Posted by: TheEvilEye 14th March 2017 15:47
What was the moment in this game that made you go from "This game's decent so far" to "whoa, this game is amazing" while experiencing it, probably for the first time?

For me, it was when they showcased the split party groups, specifically this moment:

user posted image

The Moogle Party in the beginning was certainly an "oh that's neat" part, but then the moogles left you immediately, and you don't deal with most of them ever again. But when the party splits up with different missions and experiences, the game took a turn into the amazing for me.

They didn't handle party members leaving like FF4, where people just left and came back and summed up their experience through a few lines, never straying from Cecil's point of view. You got to experience each path which had its own choices and difficulty, and nice character development for each. For many of them, you get to explore and practice their unique abilities as well, and I always spend way too long on the Veldt with Gau. I think this also helps during the jarring transition into the World of Ruin for obvious reasons.

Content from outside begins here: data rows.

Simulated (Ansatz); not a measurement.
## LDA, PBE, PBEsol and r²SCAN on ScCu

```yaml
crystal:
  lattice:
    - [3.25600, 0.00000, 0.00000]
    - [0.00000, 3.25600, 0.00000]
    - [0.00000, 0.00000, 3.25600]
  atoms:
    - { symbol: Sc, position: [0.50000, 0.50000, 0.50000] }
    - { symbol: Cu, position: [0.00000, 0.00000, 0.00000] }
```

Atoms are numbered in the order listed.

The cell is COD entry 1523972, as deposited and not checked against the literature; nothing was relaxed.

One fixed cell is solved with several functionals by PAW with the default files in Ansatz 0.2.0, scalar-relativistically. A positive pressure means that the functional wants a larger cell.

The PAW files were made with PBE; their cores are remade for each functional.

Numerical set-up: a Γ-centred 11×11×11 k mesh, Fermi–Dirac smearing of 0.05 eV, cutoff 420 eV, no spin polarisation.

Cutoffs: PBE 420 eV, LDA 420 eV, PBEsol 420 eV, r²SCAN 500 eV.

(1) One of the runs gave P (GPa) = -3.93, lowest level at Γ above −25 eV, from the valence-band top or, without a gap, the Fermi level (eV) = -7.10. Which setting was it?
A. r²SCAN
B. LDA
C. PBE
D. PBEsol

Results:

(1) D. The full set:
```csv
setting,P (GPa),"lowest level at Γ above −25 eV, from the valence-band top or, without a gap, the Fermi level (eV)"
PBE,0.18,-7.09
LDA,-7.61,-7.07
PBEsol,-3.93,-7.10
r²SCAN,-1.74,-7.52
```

Posted by: Rangers51 14th March 2017 17:25
Man, this is a hard question to answer. I know I've played the game less frequently than some folks here, but I doubt anyone here played the game much before I did (though I did have to wait two days post-launch to get my preorder!).

The game definitely had me from the jump, though, as that Mode 7 intro grabbed me immediately. However, I would say that the part that really made me sit up and pay attention was the escape from Figaro on Chocoback. That was the kind of set piece that had a lot of classic dialogue and a lot of action at the same time, and it was the kind of thing that would eventually become a hallmark of Final Fantasy games - but it hadn't really been done before then, not like that.

Posted by: Sabin 15th March 2017 13:50
https://youtu.be/d44dZaV-Ue4

Kefka's laugh. First time I heard it, I was a wide eyed nine year old thinking "What ... the heck was that?"

Everyone probably remembers, but back in the day, games hardly featured much voice acting at all due to technological limitations. So to have a malevolent laugh register was something simultaneously cool and horrifying at the same time. It was new, and it was one of the subtle things that hooked me at an early age.

The "can't put the controller down" moment came after the snow battle when you discovered (and I can't believe I need to put this in spoilers--it's like the person who gets upset when someone tells them Darth Vader is Luke's father ...oops, spoiler. But for the off chance that the one person who's never played it is watching)
Possible spoilers: highlight to view
Terra is an esper.


Blew my mind. Did not see that coming.

Those were the two things that stand out on my first playthrough.

Posted by: Mr Thou 15th March 2017 19:39
The game caught me by surprise right from the start.

I had previously glimpsed the game at my friends' house, he had purchased it from an import game store with all the cash he had saved up at the time, and I thought it looked really good and felt different than all the game I had played so far on my Super Nintendo. It reminded me of a souped up version of a Zelda game for some reason, but with loads of dialogue and crazy battle system. I came and played in succession with him for a couple of weeks.

At the time, my dad used to go once a year to the NAB event at Las Vegas for the french TV, so when he asked me what I wanted for a gift, I said FF3.

My dad being one of the greatest man alive, he brought back FF3 and FF2 to boot, just to be sure, from a retail shop.

Now, to understand the last part, you have to realise one small detail : me and my friend were very eager to play when we gathered at his', so we mashed the buttons to go to our save and load it as fast as possible. But when I booted the game for the first time, it was in the small TV in my parents' room, where the console was plugged. And my dad wanted to check what he bought me, so we chatted about it a little.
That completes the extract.